Thrust is the force that moves an object, such as an aircraft,
along a specific path. It is the force that overcomes the inertia
of an object due to gravity and the resistance of an object moving
through air. In aircraft, thrust comes from propellers or jet
engines. The force of thrust of an aircraft will have a direct
bearing on its speed.
You may hear the phrase "thrust to weight ratio" in
discussions of jet fighter aircraft. This refers to a ratio between
the thrust of the jet engine and the weight of the aircraft.
All other things being equal, an aircraft with a thrust to weight
ratio greater than one /1/ can propel itself straight up against
the force of gravity. The F-16, with its 25,000 pounds of afterburner
thrust, has a thrust to weight ratio of 6.2 to 1.
Lift is the seemingly magical force that enables modern aircraft
to stay in the air. It is possible due to several interesting
principles of physics. When air moves quickly over an arched
surface, the air pressure above the surface drops. The wing on
an aircraft has a crossection shaped like the diagram below,
which causes air to speed up as it passes over. As the air speeds
up, the pressure drops above the wing. The air pressure under
the wing remains normal, which is now at a higher pessure than
the air above the wing. This difference in air pressure produces
a force in the direction of the low pressure area. This is the
force that creates lift in a wing.
The size, shape and thickness of a wing all determine
the amount of lift it will produce. Other factors that affect
lift are the velocity of the air moving past the wing and the
air pressure or density of the air.
Lift is also directly affected by the angle that the wing cuts
through the air. This angle is known as the angle of attack /AOA/.
As the AOA increases, so does lift. However, a high AOA may interrupt
the flow of air over the wing and cause a stall. This kind of
stall is almost impossible in an F-16 because the flight control
computer will never let the pilot fly with an AOA greater then
25 deg. , which is where a stall would occur in a stock F-16A.
While you don't have to worry about AOA and stalling,
your ability to control the AOA is particularly important when
landing an aircraft.
Every time we have movement through the air, we come upon the
problem of drag. Drag is the resistance of the movement of an
aircraft. While air is invisible, it is not without weight, mass
and inertia. An aircraft moving at Mach 2 is pushing aside an
enormous volume of air at a very high rate, and this air pushes
back in the form of drag.
There are three main types of drag that affect the performance
of an aircraft.
induced drag is the most important form of drag, if for no other
reason than it occurs as a result of the force of lift. Lift
is possible when a wing moves through the air at a positive AOA.
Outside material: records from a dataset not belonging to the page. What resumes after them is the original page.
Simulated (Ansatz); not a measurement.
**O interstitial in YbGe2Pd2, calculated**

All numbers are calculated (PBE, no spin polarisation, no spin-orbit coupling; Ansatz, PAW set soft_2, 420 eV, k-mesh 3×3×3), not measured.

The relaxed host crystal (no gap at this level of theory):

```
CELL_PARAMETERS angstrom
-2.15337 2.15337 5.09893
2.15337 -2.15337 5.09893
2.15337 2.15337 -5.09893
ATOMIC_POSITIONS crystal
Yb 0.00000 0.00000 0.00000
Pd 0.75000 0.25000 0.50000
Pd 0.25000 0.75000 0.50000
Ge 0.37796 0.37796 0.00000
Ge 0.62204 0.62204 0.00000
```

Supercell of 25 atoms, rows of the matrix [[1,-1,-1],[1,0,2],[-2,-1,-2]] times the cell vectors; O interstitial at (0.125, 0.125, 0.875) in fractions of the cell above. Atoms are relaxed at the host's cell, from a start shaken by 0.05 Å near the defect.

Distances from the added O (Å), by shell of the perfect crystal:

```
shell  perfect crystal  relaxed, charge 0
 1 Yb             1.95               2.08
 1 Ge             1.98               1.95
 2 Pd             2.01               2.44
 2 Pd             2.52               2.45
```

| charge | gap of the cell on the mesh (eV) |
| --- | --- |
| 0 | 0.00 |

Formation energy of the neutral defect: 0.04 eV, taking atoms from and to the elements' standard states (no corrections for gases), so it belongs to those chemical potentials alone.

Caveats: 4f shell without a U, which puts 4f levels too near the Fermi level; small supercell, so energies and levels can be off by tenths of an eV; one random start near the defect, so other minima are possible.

However, a wing at a positive AOA collides with the air it is
moving through, creating a backward force. This backward force
is called the induced drag force. Since it is a direct function
of lift, it is almost always present when flying an aircraft.
If you unload your aircraft by pushing the nose down, you will
counter the force of lift and, as such, induced drag will also
be gone. The rest of time, induced drag plays a part in the aerodynamics
of your craft.
Skin friction or parasitic
Skin friction drag /also called parasitic drag/ is a simple kind
of drag that results from wind resistance to the rough surfaces,
bumps and protuberances of an aircraft. When you load up F-16
with weapons, jammers and fuel tanks, are complicating the aerodynamic
beauty of the basic F-16. This creates drags. In each type of
store has an associated drag factor. This drag will affect your
flight performance and may limit the number of Gs you can pull.
The drag factor for your plane is displayed on the armament screen,
and it changes as you add or remove stores. The more drag you
have, the more 'sluggish" the plane will feel. In addition,
greater drag increases fuel consumption, affects acceleration,
and degrades maneuverablilty. You may have to engage full afterburner
to take off with a full load due to weight and drag influences.
When fire weapons or jettison stores, you reduce the drag factor
and its correponding effects.
Wave drag is only found in jet fighters or supersonic aircraft.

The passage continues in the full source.